Our community is home to world-renowned artists and an epicentre for the cultural industries. Arts and culture is a staple for our residents and is part of our experience as Torontonians. The cultural industries, including Film and Television, are a significant creator of employment in our community and city.
As Chair of the Toronto Film, Television & Digital Media Board, I am working to ensure that Toronto remains a major player in the cultural sector, and that Ward 14 continues to attract these good, local jobs. Working with artists, residents and businesses, I have worked to ensure our community enlivened with art, and our community is able to attract performances from all over the world.
Learn more about the Toronto Film, Television & Digital Media Board.
I encourage you to also sign up for CultureTO, a weekly e-newsletter produced by the City of Toronto's Economic Development & Culture Division that focuses on available resources and supports to help Toronto’s culture sector. Sign up for CultureTO.
You can also sign up for my weekly e-newsletter.
East End Arts
East End Arts is a non-profit community arts organization that serves the east end of Toronto. We provide inclusive arts programming and events to our local communities, including youth, newcomers, seniors and priority groups. We also provide professional development opportunities to both emerging and established artists and arts organizations.
Our service area includes wards 14 and 19, which are loosely defined to the north by the Don Valley Parkway and Sunrise Avenue, as far south as Lake Ontario, as far west as Don Valley Parkway, and as far east as Victoria Park Avenue.
The east end is an area that is brimming with artists, arts and cultural organizations, and a wide array of creative communities and projects. The neighbourhoods we serve include Blake-Jones, Danforth Village, East Chinatown, East Danforth, East York, Greektown, Greenwood-Coxwell, Leslieville, O’Connor Parkview, Old East Danforth, Pape Village, Parkview Hills, Riverdale, Studio District, The Beaches, Topham Park, West Danforth, Woodbine Gardens and Woodbine-Lumsden.
Crow’s Theatre
Resonating with Toronto’s civic, community and cultural milieu – Crow’s Theatre at Streetcar Crowsnest adapts and evolves as the social, economic, cultural environment of the city adapts and evolves. Crow’s Theatre is distinguished as a preeminent cultural destination for its far-reaching imagination, ideas, exchange, diversity and grassroots belief in how artists and their work can change and sustain the life of communities. Crow’s Theatre is accessible to people of all backgrounds and ages. Crow’s Theatre is a catalyst in the community focusing on transformative experiences in unexpected places through the universality of the arts.

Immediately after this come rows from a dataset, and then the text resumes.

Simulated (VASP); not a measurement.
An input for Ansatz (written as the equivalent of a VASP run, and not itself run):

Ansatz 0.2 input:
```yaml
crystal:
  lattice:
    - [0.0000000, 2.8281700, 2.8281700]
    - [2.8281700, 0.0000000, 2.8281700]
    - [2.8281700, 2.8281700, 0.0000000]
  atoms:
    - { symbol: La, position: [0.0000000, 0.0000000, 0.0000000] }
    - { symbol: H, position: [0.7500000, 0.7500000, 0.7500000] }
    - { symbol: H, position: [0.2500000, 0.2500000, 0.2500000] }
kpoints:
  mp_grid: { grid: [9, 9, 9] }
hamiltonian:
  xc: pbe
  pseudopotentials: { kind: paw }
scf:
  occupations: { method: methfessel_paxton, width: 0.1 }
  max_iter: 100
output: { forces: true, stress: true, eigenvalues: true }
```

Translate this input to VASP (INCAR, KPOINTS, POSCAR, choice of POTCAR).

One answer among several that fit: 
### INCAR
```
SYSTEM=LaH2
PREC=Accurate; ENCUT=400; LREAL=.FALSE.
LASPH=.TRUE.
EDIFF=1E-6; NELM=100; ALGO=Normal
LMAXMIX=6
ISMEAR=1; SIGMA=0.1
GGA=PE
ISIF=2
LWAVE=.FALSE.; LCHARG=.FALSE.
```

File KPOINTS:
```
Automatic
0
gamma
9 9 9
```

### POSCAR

In our home at Streetcar Crowsnest, Crow’s Theatre is a unique addition to the ecology of Toronto’s non-profit arts scene, filling a long-standing need for a year-round venue in the East End of Toronto. In our third year, Crow’s has quickly become a stimulant for a year-round flourishing arts and events space.
xoTO Schools
The City of Toronto in collaboration with the local screen industry, has established xoTO Schools, a pilot program with the Toronto District School Board (TDSB) to enable enhanced access for location filming in 11 pre-approved TDSB properties. The scouting and permit application processes are streamlined for each of these properties, with the program offering a special daily rate card and 72-hour permit turnaround. More information on the program and the 11 sites currently participating are available through Ontario Creates and the city’s news release.
Murals
Ward 14 is full of beautiful street art and murals. You can find them on the sides of buildings, in lanes, along fences and in our parks.
StreetARToronto (StART) is a suite of innovative programs designed specifically for streets and public spaces. Initiated in 2012 as an integral part of the city’s Graffiti Management Plan, StART has been successful in reducing graffiti vandalism and replacing it with vibrant, colourful, community-engaged street art. StART programs encourage active transportation (walking and cycling), make our streets more beautiful and safe, showcase local artists, mentor emerging talent, reduce overall infrastructure maintenance costs and more.
The East End Bridges to Art Project was a project I initiated in 2017 with the idea of painting a series of murals on the rail bridges in Toronto-Danforth.
Leslie Barns Art
As part of the site plan agreement for the TTC's Leslie Barns in 2009, I negotiated a major contribution for public art to anchor Leslie Street as the gateway to the Leslie Spit. Following a nation-wide art competition, artist Dean Baldwin was awarded the contract by the City of Toronto in 2017.
You will find the magnificent "Typha" – an homage to the Leslie Street Spit – now at the south-east corner of Lakeshore and Leslie. This piece is constructed of Toronto streetcar railway track, rods and other profiles of Corten weathering steel, which have been sculpted into an impressive collection of reeds, rushes and cattails bundled into a five ton flower arrangement.